CELLPHONES: Xiaomi On Defensive As Momentum Slows

Bottom line: Xiaomi’s latest moves and remarks reflect attempts to rekindle its fading momentum, as its growth slows and it faces a rising challenge from LeTV and a resurgent Apple.

Xiaomi battles slowing momentum

Sputtering smartphone sensation Xiaomi is in a flurry of headlines as we go into the weekend, spotlighting the recent challenges it is facing as it tries to maintain its breakneck growth and live up to huge expectations it created for itself. The most revealing of those portrays Xiaomi’s charismatic chief Lei Jun in a rare defensive posture, at a company event where he took aim at the increasingly threatening LeTV (Shenzhen: 300104).

The second headline comes from the same event, and boasts of Xiaomi’s heavy spending on content for its online services over the last 2 years, again taking aim at LeTV. Lastly there’s the news that US chip giant Qualcomm’s (Nasdaq: QCOM) China chief has jumped ship to take up an executive position at Xiaomi. Again, this looks like Xiaomi’s attempts to portray itself as a hot company that can still attract top talent away from leading western companies.
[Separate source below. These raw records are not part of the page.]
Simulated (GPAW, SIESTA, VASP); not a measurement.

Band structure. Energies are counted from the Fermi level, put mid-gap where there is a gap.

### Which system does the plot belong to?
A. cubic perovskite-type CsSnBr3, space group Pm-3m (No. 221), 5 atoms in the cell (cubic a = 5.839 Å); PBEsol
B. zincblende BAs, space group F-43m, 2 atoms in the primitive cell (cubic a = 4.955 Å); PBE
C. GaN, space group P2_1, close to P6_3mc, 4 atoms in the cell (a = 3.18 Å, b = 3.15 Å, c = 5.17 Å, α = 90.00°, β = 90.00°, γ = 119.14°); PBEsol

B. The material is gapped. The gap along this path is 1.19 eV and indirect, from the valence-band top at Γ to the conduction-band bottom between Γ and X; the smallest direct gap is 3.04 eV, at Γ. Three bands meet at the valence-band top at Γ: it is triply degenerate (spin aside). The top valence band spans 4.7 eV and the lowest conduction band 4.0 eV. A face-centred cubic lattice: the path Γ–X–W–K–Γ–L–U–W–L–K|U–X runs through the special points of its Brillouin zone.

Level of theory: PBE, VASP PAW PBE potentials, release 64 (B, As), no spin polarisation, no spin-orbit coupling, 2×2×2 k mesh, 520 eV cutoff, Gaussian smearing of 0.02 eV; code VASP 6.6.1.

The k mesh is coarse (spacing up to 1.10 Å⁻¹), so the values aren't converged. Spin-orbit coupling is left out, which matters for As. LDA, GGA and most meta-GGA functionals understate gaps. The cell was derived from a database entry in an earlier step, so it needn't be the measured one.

I honestly don’t have much sympathy for Xiaomi’s sudden slowing of momentum these last few months, since it aggressively courted the media attention that ultimately created such high expectations in the first place. The company was king of the world at the start of this year, when it took the spot as the world’s third largest smartphone brand and earned a hefty valuation of $45 billion just 4 years after its founding. (previous post)

But since then its growth has slowed dramatically, partly due to a resurgence by Apple (Nasdaq: AAPL) in China and also an intellectual property dispute in India, its second biggest market. Frankly speaking, I think Xiaomi’s biggest enemy in this case is itself. It makes a reasonably good product and has developed a cool and trendy image that is the envy of many smartphone rivals. But the huge expectations it has created for itself are forcing it to take steps that could dilute that image and ultimately overextend itself.

We’ll begin this Xiaomi round-up with the headline that has Lei Jun making numerous comparisons between the content available on his own products with rivals offered by LeTV. (Chinese article) LeTV’s equally charismatic and aggressive CEO Jia Yueting is never mentioned in Lei’s remarks, but he’s certainly in the background as LeTV poses a growing threat.

Lei made his remarks at a press conference where Xiaomi made a number of announcements, including the fact that the company has spent 1.8 billion yuan ($300 million) to build up its content business since 2014. (English article) Xiaomi ultimately hopes to build up an ecosystem around its products, offering content and other services over its smartphones and Internet-connected TVs.

That strategy looks increasingly similar to LeTV, which began its life in the video realm by offering products and services via computers and later TVs. This year LeTV also moved into the smartphone space, posing a direct challenge to Xiaomi, saying it wanted to create a similar ecosystem of services offered over a wide array of products like computers, TVs and smartphones.

We’ll close this post with the executive move, which has Qualcomm’s Greater China chief Wang Xiang leaving to take up a position as a senior executive at Xiaomi. (Chinese article) The high-profile defection is the latest in a long series of such executive moves from major western companies to Xiaomi, which is always quite happy to publicize its new recruits. I honestly think Xiaomi is a good company with solid products and good marketing skills. But if I were advising it, I would suggest it take a break from its usual headline-chasing ways for a while and focus instead on the more serious business of laying a more solid foundation for its future development.